Who do you think were the most influential reporters on major news stories in 2010?
If you said the New York Times, CNN, and NPR, you’d be mostly right. But to be completely correct, you’d need to include another triumvirate: Lambert, O’Brien and Martin. If those names aren’t ringing a bell, it’s because they’re not really reporters; they’re pop-culture luminaries with active Twitter accounts. The researchers behind pulseofthetweeters.com analyzed the recently released Top Twitter Trends of 2010 to see how topics such as the Haitian earthquake, Gulf oil spill and Chilean miner rescue were covered on the social-media platform. According to their data – which ranks tweeters based on how many followers they have and how much interest they and their followers show in a particular topic – American Idol runner-up Adam Lambert was actually the most influential tweeter on Haiti, and Conan O’Brien and Ricky Martin reigned atop the list of those commenting on the Chilean miner saga.
While it’s hard to really define “influence” in this context – and in the interest of full disclosure, I should note that I currently work at Northwestern’s engineering school, the researchers’ home base – it’s also difficult to deny that these celebrities really do have a major audience hanging on their every word. O’Brien (@conanobrien) and Martin (@ricky_martin) boast more than two million followers each, while Lambert (@adamlambert) has around 815,000 people keeping track of his activities, which, at the time of this writing, included deciding whether or not to shave (spoiler: he did).
In case anyone was about to rant about the lack of seriousness of the Twitter audience, it should be noted that the New York Times (@nytimes) beats everyone with over 2.8 million followers. So it’s not solely a numbers game. The rankings appear to indicate that followers of these stars are more likely to share (aka re-Tweet) and further comment on their Tweets somewhat more than those of established news organizations.
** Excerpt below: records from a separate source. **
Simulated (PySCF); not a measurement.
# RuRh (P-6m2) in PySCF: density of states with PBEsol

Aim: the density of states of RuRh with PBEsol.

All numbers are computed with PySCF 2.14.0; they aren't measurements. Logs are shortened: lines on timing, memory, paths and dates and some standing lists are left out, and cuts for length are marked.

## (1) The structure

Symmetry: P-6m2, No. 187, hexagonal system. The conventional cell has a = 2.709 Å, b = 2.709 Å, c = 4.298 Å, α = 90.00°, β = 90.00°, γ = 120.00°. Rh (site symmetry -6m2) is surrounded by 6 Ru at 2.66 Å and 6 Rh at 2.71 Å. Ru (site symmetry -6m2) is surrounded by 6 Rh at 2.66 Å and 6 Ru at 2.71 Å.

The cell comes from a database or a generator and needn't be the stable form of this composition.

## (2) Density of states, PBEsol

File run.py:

Why might this be the case? An examination of the 140-character messages the celebs were actually typing sheds some light on the situation. Martin is probably the most consistent and impassioned among the three, repeating the #FuerzaMineros hashtag several times throughout the saga (just one of many social issues he Tweets about). His emotional Tweet on the day of their rescue: “CHI CHI CHI LE LE LE!!!! VENGA!!!! #FUERZAMINEROS”. O’Brien, unsurprisingly, took a more humorous tack. On 7 October 2010, he wrote: “The Chilean Miners could be released this weekend…just in time to see Michael Bolton sing on DWTS. Guys, what’s an extra day?” Following the rescue on 14 October, he noted that the mine was found to be “a rich source of ‘man-stank.’”
Lambert’s messages over the six weeks following the Haiti earthquake offered an effective mix of personal pleas for donations, notes of thanks to donors, re-Tweets of related messages and promotion of how his and others’ music was helping the cause.
I’d actually argue that the content is secondary in this situation, overshadowed by something more difficult to see: a strong connection unrelated to these major events. Where the New York Times (which, as the numbers show, is not exactly hurting) would obviously be a better source of information on news topics, the news organization, for all its great work, may find it more difficult to create much of a day-to-day relationship with those members of the Twitter public who are mainly on the platform to interact with friends – whether the real or virtual kind. It’s not so hard to understand that when news breaks, those “friends” are going to be the ones whose reactions they seek out – and perhaps internalize – most often. In this increasingly fragmented media landscape, we expect to be able to get our news wherever we choose to be and whoever we choose to listen to.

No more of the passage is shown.